When the atom was split... Science

Cockcroft-Walton's atom splitting experiment

A Cockcroft-Walton generator   | Photo Credit: Wikedia Commons

When two people discover something simultaneously, or within weeks of each other, working independently, you expect both to be rewarded. But if only one of them picks up the Nobel Prize, while the other isn’t given the entire credit, it definitely lends for a story. Yes, I’m referring to the discovery of Vitamin C and the two men behind it that we looked at last week.

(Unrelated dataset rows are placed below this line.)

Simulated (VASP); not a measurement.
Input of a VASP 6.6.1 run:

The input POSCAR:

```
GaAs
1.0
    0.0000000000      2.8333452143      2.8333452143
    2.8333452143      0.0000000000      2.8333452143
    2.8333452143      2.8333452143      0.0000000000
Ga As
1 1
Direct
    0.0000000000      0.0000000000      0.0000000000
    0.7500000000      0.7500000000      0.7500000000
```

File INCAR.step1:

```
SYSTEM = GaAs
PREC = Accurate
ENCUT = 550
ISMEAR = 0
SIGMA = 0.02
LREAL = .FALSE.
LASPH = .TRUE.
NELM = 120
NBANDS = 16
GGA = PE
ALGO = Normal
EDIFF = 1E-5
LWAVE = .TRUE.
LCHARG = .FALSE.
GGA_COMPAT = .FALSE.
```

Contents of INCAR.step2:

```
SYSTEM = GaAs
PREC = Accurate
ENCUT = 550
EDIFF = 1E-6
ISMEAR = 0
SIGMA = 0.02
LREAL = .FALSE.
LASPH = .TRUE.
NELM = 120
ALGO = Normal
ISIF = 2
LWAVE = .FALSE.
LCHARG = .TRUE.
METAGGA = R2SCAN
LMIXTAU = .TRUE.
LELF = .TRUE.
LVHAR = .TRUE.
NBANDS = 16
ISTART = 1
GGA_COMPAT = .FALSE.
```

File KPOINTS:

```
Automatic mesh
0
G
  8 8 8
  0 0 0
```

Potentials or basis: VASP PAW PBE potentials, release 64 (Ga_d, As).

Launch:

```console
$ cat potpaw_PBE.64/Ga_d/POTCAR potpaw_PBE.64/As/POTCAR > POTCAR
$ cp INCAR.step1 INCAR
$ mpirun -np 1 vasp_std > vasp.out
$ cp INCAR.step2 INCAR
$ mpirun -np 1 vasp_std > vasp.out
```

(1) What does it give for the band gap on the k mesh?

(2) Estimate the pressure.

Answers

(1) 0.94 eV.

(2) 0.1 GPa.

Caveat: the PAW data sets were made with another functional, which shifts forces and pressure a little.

This time around, we are going to see how two people worked together to change the course of their chosen field. Better still, both of them were jointly awarded the Nobel Prize in Physics in 1951 “for their pioneer work on the transmutation of atomic nuclei by artificially accelerated atomic particles”. Going over the head? Let's split up and find out…

John Cockcroft was born in 1897 to a family of cotton manufacturers. A varied educational background that included mathematics at Manchester University, electrical engineering at the College of Technology in Manchester and Mathematical Tripos at St John’s College, Cambridge meant that he was one of those few theoreticians who could put together his mathematical and engineering skills. These stints of education were interspersed by the World War I and a period when he served as an apprentice with an electrical company.

Ernest Walton was born in 1903 and was educated in Belfast and Dublin. He excelled in mathematics and science while with Trinity College, Dublin and graduated in 1926 with first class honours in mathematics and experimental science.

Cockcroft and Walton came together while at the Cavendish laboratory under Ernest Rutherford. In 1928, George Gamow showed that particles could tunnel through potential barriers by applying the newly available quantum mechanics. Cockcroft understood the implications of Gamow’s tunnelling theory - that a much lesser energy than earlier thought might be sufficient for a proton to penetrate the nucleus.

By 1929, they had built the Cockcroft-Walton generator, which with a system of capacitors and thermionic rectifiers could reach voltages up to 600,000 volts. It took them three more years but on April 14, 1932, the research duo bombarded a layer of lithium with hydrogen in a discharge tube that had been accelerated using their generator.

The result? The lithium broke into two helium nuclei and shot off in opposite directions - an atom had been split and nuclear transmutation of one element (lithium) to another (helium) had been achieved for the first time under human control.

Cockcroft and Walton also observed a loss in the total mass of the nuclei, while measurements indicated that the total kinetic energy of the helium nuclei were greater than that of the original hydrogen and lithium nuclei. Even though these initial computations had experimental error, it provided evidence of Einstein’s law (E = mc2) and laid the foundations for further scientific work to confirm the equation in detail.

The duo employed the Cockcroft-Walton multiplier for most the of their research that followed, which eventually led to them bagging the Nobel Prize in Physics in 1951. The Cockcroft-Walton circuit is not only still used to supply voltage in large particle accelerators, but is also employed in everyday high voltage electronic devices like photocopiers and x-ray machines.